They traversed churches teaching the youth about HIV prevention and distributing condoms to them. Israel Sentongo, 56, a part-time emcee and a teacher, is the only male member in the group. “Men perceive me as a weakling because I am in a women’s group.
To me, what matters is what I will gain from the group. Through training and sharing experiences, I have learnt to save and invest my money,” he says. Ssentongo, a father of 10 owns four cows, five goats and over 150 chicken. He has worked with Kabonesa for over 15 years. He describes her as a high spirited fighter with an urge to succeed.
“She sometimes uses her own resources to help women in this village, especially the widows,” he said. One woman who owes her success to Kabonesa is Rebecca Kalebu, 38, a widow who lost her husband in August last year.
“After the death of my husband, Kabonesa encouraged me to save with the group,” Kalebu says. Currently, Kalebu takes care of her two children and pays school fees for them.
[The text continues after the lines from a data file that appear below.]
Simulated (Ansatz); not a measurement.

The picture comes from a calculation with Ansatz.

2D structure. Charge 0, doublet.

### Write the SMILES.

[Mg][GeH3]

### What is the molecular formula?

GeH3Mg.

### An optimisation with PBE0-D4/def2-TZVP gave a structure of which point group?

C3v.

As the area leader, Ssentongo says their biggest challenge is poor funding and attitudes of the men. “If we could get more funding from the Government, we would ably cross the barriers,” he says.
Kabonesa plans to develop her group into a full scale organization that looks after widows, offers financial and psychological assistance to those people living with HIV/AIDS and teach the youth the dangers of early and irresponsible sexual behaviour.
Currently she spends her free time taking care of her husband.